Several Customs Claims Impacted As Supreme Court Redefines DRI Powers 

The impact of the Supreme Court Decision in the Canon India case.

Shipping containers sit stacked on the Hyundai Force container ship at the Jawaharlal Nehru Port. (Photographer: Dhiraj Singh/Bloomberg)

A Supreme Court bench led by the Chief Justice of India on Mar. 9, pronounced a critical judgment that concerns the jurisdiction of officers in the Directorate of Revenue Intelligence.
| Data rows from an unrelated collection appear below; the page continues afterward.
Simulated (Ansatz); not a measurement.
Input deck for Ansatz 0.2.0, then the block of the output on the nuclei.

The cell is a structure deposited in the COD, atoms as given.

The DRI is the apex investigative body in Indian customs law matters and is tasked with “….detecting and curbing smuggling of contraband, including drug trafficking and illicit international trade in wildlife and environmentally sensitive items, as well as combating commercial frauds related to international trade and evasion of Customs duty”. In a large number of cases, duty demands are booked by the officers of the DRI, while carrying out a re-assessment of the import-consignment. More often than not, they involve contentious issues concerning both facts and law.

Section 28(4) of the Customs Act, 1962, mandates that “the proper officer” reassess the bill of entry, filed in respect of imported goods that have been assessed and cleared (by the Customs officers).

In the Canon India case before the Supreme Court, certain imported cameras were cleared after due verification and review of the declarations, by the Deputy Commissioner of Customs. Officers of the DRI however reassessed the claim, i.e. denied the exemption sought, demanded duty with interest, imposed penalty on the importers, and confiscated the offending goods.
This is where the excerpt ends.